One of the new generation of mole trappers can be found working the fields and gardens of rural west Wales. Simon Hansell started trapping moles
as a child, and what began as an excuse for avoiding schoolwork became an obsession and later became his profession. “At first I hardly caught a thing,” he says, but inspired by the tales told of old trappers whose catches were counted by the hundred, he persevered. “I decided that I was determined not to be beaten by a mole!”
Even when he started work as a gamekeeper, he still found time for trapping moles. “I couldn’t seem to stay away from them,” he confesses.
The tools of the trade are simple: just the traps, flags to find them again, a prod to help locate the tunnels beneath the turf, and a small spade to dig down to them. Today there are two main designs of traps in use – the scissor (or pincer) version, and the type that Simon uses, the half-barrel. These are carefully sited in the mole’s underground runs; both have a powerful spring mechanism designed to catch the mole around its body when it pushes through. Set correctly, they will kill instantly. And that is an important part of an experienced trappers’ skill. “My job isn’t just about setting traps so they will catch a mole, it’s setting them so they will kill it instantly. I don’t want any suffering. It’s why I don’t use any chemicals or poisons, and why I never have.”
 
Making a difference
Trapping is still largely a seasonal pursuit; the bulk of the work takes place between November and early summer “Sometimes, when the ground is frozen hard, which it has been a lot this year, you can’t work at all. Then it gets really frustrating,” Simon says. So what does a mole trapper do for the rest of the year? “This one recovers,” he jokes. “When it’s busy, it’s hard to keep up, even when you’re working every moment possible.”

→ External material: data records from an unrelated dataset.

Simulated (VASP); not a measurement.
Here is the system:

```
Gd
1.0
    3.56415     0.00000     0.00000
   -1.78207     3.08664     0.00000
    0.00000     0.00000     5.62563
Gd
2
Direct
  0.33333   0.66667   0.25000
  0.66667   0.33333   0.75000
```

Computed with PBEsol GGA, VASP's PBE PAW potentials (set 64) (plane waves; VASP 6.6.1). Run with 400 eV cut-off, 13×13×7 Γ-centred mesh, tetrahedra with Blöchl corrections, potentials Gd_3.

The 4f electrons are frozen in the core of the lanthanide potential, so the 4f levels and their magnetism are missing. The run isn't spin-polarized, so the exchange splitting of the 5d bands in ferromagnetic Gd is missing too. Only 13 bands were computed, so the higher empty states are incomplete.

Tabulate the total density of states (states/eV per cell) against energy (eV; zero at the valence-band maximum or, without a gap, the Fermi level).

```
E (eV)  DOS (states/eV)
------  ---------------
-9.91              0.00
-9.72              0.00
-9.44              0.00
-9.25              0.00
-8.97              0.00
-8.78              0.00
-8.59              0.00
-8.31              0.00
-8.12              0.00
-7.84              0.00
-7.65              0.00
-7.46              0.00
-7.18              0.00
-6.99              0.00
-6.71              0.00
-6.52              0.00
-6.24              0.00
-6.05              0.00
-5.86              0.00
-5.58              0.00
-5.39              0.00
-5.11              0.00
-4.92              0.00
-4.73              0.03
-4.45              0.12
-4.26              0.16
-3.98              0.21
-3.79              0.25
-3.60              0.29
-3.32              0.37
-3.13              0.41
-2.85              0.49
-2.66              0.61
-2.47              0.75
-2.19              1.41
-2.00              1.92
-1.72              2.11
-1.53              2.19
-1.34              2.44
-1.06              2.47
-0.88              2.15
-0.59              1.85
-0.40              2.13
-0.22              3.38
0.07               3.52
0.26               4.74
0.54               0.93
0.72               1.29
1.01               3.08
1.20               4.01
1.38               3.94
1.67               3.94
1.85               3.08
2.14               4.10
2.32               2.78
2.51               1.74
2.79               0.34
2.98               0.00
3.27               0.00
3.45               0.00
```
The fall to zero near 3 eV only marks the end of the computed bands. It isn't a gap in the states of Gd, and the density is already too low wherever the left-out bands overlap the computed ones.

Trapping is obviously a tough job, so what keeps Simon going? “I like being able to make a difference. Round here farmers are really struggling to make ends meet. Some are at their wits end, with whole fields ruined by moles. I can give them their land back.”
So is mole trapping an art, a craft, or is it a skill? “It’s not something I’ve really thought about. It’s just how I live. It’s my life and I love it.”